A green result should still be checked against reconnect storms, sticky-session distribution, health-check draining, autoscaling lag, TLS handshakes, broker replay, and regional failover. WebSocket fleets often fail during transitions, not during steady idle load.
Technical Details:
WebSocket node sizing starts with reserved demand and then evaluates per-node ceilings. The resource model is intentionally conservative because the safe fleet size is driven by the tightest constraint. A memory-rich node does not help if the descriptor limit is lower, and a high descriptor limit does not help if outbound fanout saturates the egress budget.

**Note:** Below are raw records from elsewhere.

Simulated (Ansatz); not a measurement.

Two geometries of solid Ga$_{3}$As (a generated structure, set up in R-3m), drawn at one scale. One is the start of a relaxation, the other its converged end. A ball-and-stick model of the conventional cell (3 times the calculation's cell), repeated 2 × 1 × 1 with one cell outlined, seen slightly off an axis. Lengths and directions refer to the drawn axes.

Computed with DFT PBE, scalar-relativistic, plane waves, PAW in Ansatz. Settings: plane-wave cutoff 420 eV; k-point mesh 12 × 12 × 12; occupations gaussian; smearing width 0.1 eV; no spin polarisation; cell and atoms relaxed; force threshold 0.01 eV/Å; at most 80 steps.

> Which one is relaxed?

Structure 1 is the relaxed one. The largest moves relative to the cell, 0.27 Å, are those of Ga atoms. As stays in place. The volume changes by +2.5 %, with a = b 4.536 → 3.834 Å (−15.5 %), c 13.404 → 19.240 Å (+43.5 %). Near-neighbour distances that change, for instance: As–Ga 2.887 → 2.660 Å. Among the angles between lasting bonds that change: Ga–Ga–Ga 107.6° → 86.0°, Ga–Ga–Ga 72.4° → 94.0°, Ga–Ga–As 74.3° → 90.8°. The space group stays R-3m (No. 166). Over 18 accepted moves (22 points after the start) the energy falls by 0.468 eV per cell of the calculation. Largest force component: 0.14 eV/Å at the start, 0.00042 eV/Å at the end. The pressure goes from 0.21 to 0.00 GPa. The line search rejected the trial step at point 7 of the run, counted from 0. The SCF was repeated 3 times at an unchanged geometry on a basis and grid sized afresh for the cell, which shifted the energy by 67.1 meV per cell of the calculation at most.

Planning reserve and node-loss reserve serve different jobs. Planning reserve increases the socket target before the serving-node count is calculated. Node-loss reserve is added after that serving-node count is known, so those reserve nodes are not counted as serving capacity when failover capacity is checked.
Formula Core:
The formulas use decimal percentages, so a 25% planning reserve is written as 0.25 and a 65% network ceiling is written as 0.65.
| Symbol | Meaning | Visible input or result |
|---|---|---|
| P | Observed or forecasted peak open sockets. | Peak concurrent sockets |
| T | Peak sockets after planning reserve. | Reserved connection target |
| G, M, u | Node memory in GB, memory per socket in KB, and allowed memory utilization. | Node RAM budget, Memory per connection, Memory utilization ceiling |
| F | Total descriptor limit before the 1,024 descriptor runtime reserve is subtracted. | File descriptor limit |
| S, m, o | Average payload bytes, messages per connection per minute, and protocol overhead. | Average outbound payload, Outbound message rate, Protocol overhead |
| E, n | Node egress ceiling in Mbps and allowed network utilization. | Node egress ceiling, Network utilization ceiling |
| L | Whole nodes reserved for failover or planned loss. | N+ node loss reserve |
With the default chat and presence values, 75,000 peak sockets with a 25% reserve become 93,750 target sockets. The memory ceiling is about 734,003 sockets per node, the descriptor ceiling is 64,512 sockets per node, and the egress ceiling is about 765,065 sockets per node. The tested runtime cap of 30,000 is lower than those derived limits, so safe capacity is 30,000 sockets per node. The base serving requirement is four nodes, and N+1 reserve makes the recommended pool five nodes.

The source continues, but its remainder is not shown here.